The future under construction
October 31, 2011
The approaches of industrial management have given us remarkable material well-being over the last few centuries, but are increasingly being criticized for not being suited to handling the needs of today. Organizations need to excel in innovation. Companies also need to embrace rapid change and uncertainty. Some of the most creative ones have even gone so far as to take a “let’s just do cool things and see what happens” approach, trying to avoid traditional governance systems. Is this yet another sign that management is in crisis?
The industrial theory of management is based on top managers choosing the future of their organization and guiding its development in the right direction. The belief is that managers can make useful forecasts and set goals. Their daily responsibility is to monitor activities to identify gaps between the goals and actual outcomes so that the gaps can be closed. Uncertainty plays a minor role. Managers know what is going on.
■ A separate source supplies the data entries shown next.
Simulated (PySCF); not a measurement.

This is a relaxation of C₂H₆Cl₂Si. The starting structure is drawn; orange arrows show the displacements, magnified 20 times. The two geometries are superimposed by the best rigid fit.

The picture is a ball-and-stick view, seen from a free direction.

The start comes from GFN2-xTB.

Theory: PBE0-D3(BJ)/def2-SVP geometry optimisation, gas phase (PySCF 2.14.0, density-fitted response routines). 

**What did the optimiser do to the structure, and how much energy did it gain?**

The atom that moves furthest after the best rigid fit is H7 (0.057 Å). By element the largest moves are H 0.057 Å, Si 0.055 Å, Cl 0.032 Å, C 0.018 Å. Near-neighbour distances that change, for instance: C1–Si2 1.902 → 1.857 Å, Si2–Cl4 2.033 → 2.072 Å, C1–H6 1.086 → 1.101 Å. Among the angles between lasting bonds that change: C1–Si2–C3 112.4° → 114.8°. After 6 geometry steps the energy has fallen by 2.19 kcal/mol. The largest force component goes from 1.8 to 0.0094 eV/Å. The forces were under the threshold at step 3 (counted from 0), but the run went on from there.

Every business is a set of assumptions that are taken as given, thus reducing the perceived uncertainty. The whole plan–execute cycle is a process designed to prove those assumptions correct. But assumptions are never totally right most often not totally wrong, either. Accordingly, it is quite seldom that ideas are turned into a successful business in just the way described in the business plan. Things change.
In conditions of rapid change and uncertainty, there have to be systematic processes indicating progress and new opportunities as they emerge. This is much more important than forecasting or planning. It is about testing the assumptions continuously and signalling which assumptions are helpful and which are not. It is about finding out repeatedly which of the efforts are creating value and which are wasteful. Are we on the right track? Are we progressing? What new possibilities have become visible?
Lean thinking defines value as providing benefit to the customer. Anything else is waste. But what if we really don’t know? Then the most important business process is to find out. We have to learn what creates value for different customers in different situations. “Anything that does not contribute to learning is waste” as Eric Ries puts it. The business challenge for a creative company is to learn fast and cheaply!
Management theory needs to leave behind the industrial, mechanistic model of reality and the belief in linear if-then, causality. The sciences of complexity, non-linear dynamics, uncertainty and creative learning are the foundations of modern, human-centric management.
The task of managers is not the reduction of uncertainty but to develop the capacity to operate creatively within it. Ilya Prigogine wrote in his book “The End of Certainty” that the future is not given, but under perpetual construction:
“Life is about unpredictable novelty where the possible is always richer than the real.”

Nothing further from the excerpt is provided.